We Don’t Have to Be the Building

To say this has been a huge project is a wild underestimation of many things. The idea for a project that engaged with my own queer and trans* communities, trying to find ways to creatively tell my own and our stories, started rolling around in my head a number of years ago. I felt inadequately skilled to try then; in my practice of drawing and making, but also in whether I thought I had the right to tell other peoples’ stories in any way. What became apparent over the last few years is that I needed to keep trying, and to find ways to use my art making skills in new ways; useful ways. I believe that being an artist is a job, and I wanted to make sure I was doing mine; as a curious, open, brave and skillful storyteller.

What made it all feel possible was when I began to think of it as searching for my own whakapapa through queer activism. I felt like it was ok for me to ask, as long as it was always ok for people to say yes, or no. I had a need to position myself, connect myself, ask for help, listen to stories and hear and see myself through the past and in the future. So I started asking.

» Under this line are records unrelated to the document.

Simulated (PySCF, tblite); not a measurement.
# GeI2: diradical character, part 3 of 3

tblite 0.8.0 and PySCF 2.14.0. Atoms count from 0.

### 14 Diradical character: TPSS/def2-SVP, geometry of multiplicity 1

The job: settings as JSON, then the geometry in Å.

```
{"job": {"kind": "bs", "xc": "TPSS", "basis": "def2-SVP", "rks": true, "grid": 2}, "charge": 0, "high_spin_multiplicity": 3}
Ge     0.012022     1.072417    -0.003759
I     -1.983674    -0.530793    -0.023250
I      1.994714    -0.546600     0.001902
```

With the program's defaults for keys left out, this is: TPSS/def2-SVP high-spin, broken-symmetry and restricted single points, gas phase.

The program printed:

2016 is the 30 year anniversary of Homosexual Law Reform; a time when groups came together to protest and work together for human rights. I was particularly interested in the lesbian, bi-sexual, trans*, female identified, mana wahine and takataapui stories around this time; people who the law did not affect directly, but who saw it as a human rights issue. I learnt a lot from the archives about solidarity, and divisions within our communities. There was soul searching on all sides; how to listen to each other, how to help, why we should help. I read gay men writing about their own sexism and wanting to fix it. I read lesbians writing about their concerns that we should be careful of the female socialised belief that we should always be helping others, and that we need to retain energy for ourselves. I read about gate keeping to lesbian and women’s spaces; that bi-sexual women in particular suffered a great deal of judgement, derision and exclusion.

This research helped me to build a kaupapa of inclusion and openness. I learned from my responses to our histories that the hard way must be taken; the way of acknowledging difference, division, pain, multiplicity and need. Need for each other, and need for expression of all things.

The first panel in the light boxes says “My whakapapa is full of queers and artists. Some of whom survived, and some who didn’t.” In many cases, their survival seems to have depended on their ability to express themselves in various ways. It feels like what has been handed down to me is this taonga of expression; to find a way.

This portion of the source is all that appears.